David Farrar: Empowering Parents


Erica Stanford announced:

Every parent wants to see their child thrive at school — to feel confident, supported, and capable. Today, the Government is taking a major step toward making that aspiration a reality with the launch of a new Parent Portal: an online resource designed to enable families to play their part in their child’s learning.

“This is about giving parents clarity, confidence, and practical tools to support their child’s learning journey,” says Erica Stanford.

Launching today, the Parent Portal will provide a clear, easy-to-understand year by year guide to what children will be learning in English and maths under New Zealand’s refreshed, knowledge-rich curriculum.

This is a great, much needed, initiative. By chance I have been meeting with a variety of parents of school aged kids, discussing changes to the education system which would help empower parents – who are meant to be active partners – in the schooling system.

One of the issues we identified was that so many parents have no idea what their child should be able to do each year. And two ten minute meetings a year isn’t sufficient.

The idea we had is that every term a parent should get from their school a short plain English summary of what subject areas will be taught in the next term, and what they will be covering in class.

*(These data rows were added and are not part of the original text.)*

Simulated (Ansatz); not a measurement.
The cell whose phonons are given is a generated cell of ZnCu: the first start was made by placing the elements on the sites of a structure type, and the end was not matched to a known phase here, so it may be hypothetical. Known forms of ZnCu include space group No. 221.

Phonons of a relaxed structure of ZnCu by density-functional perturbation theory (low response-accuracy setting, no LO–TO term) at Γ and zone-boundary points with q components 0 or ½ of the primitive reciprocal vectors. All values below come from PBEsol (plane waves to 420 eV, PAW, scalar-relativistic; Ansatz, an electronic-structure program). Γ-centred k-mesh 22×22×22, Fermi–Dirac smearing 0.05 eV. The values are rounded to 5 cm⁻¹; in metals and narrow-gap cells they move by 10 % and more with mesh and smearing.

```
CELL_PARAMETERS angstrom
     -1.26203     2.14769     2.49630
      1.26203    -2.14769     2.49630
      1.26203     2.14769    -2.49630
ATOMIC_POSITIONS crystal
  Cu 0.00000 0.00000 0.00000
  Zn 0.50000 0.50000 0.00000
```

The Government’s parent portal goes 90% of the way towards this goal. It provides simple summaries of the curriculum by subject, and year. So for example I can look up the Year 4 Maths curriculum and get:
  • work with larger numbers and use estimation by comparing numbers up to 10,000 and adding and subtracting 2 and 3-digit numbers. They’re also using rounding and words like ‘about’, ‘more or less’, and ‘close to’ to estimate and check their answers
  • multiply and divide building on their Year 3 multiplication facts (2-, 3-, 5-, and 10-times tables). Your child is learning the 4- and 6-times tables. They practise multiplication and division, like 23 x 5 or 44 ÷ 4, using methods such as the ‘family of facts’ (for example, 4 x 5 = 20, 20 ÷ 4 = 5)
  • begin learning about decimals and develop fraction ideas by connecting ideas about fractions to decimal numbers (for example, 3/10 is the same as 0.3) and adding numbers with 1 decimal place (for example, 1.3 + 0.2 = 1.5). They’re also learning to add simple fractions and find fractions of whole amounts (for example, “if you eat 1/5 of 40 strawberries, how many did you eat?”)
  • work with money by making amounts of money using dollars and cents, calculating amounts with dollars and cents, and working out change using whole-dollar amounts.
This allows parents to supplement school time, by working at home with their kids. And the portal even has suggestions as to stuff you can do with them at home.

I hope the portal is widely promoted to parents.

It is so nice to have a government that wants to empower parents in the education system. This has not always been the case.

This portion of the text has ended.